Aunt Jane’s Quiche | Dishin & Dishes

Aunt Jane's Quiche | Dishin & Dishes

Every fourth Sunday, Mr. Wonderful and I make breakfast for our church worship team.  They do four services a day which puts them at church sometimes from 8 a.m. to 2 p.m. and until four of us signed up to cook for them they had a box of donuts.

Now don’t get me wrong, on any given day, a box of donuts is a grand thing,  but it probably doesn’t provide a whole lot of sustenance.  And besides, Mr. Wonderful made homemade cinnamon rolls, so they were covered in the area of sweets.

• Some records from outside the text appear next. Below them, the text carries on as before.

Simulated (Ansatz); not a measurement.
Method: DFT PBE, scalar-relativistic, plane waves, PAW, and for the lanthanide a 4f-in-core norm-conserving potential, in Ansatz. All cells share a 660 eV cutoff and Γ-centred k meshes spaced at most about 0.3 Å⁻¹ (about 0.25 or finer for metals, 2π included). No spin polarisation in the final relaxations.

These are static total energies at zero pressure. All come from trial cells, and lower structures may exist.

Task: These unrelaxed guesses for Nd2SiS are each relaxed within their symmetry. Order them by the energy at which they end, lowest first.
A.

Sunday I wanted to make quiche, and the best quiche recipe I could think of was my Aunt Jane’s quiche.



This is my Aunt Jane.






I have such fond memories of weekends at my aunt’s house with my cousins Laurie, Karen and Diane and my poor brother Steve (the only boy in the group).  Their house backed up to the woods on one side and an elementary school on the other which meant that we had a playground to play on.  The trails through the woods gave us young adventurers a mysterious place to explore but the greatest fun was for my Uncle Duane to pull us on a toboggan on his snowmobile through the the dark woods at night with only the light of the snowmobile to guide us.

I remember falling off the snow-mobile and my cousins and I clinging together in the dark woods until he realized we were gone and came back after us.  All great fun for young kids bundled up in puffy snowsuits in the winter.  No one here in Oklahoma knows what great fun snowmobiles can be.  I don’t even think you can buy one here.

Aunt Jane also used to make wonderful and delicious food.  Breakfast offered things like pancakes, and thick-sliced bacon.  Aunt Jane always put out little bowls of things like chocolate chips, pecans and powdered sugar to sprinkle over the pancakes, and as a young child, I was in heaven!

She will always be special in my heart and has been such a wonderful aunt to me (and great-aunt to my kids).

I love her dearly.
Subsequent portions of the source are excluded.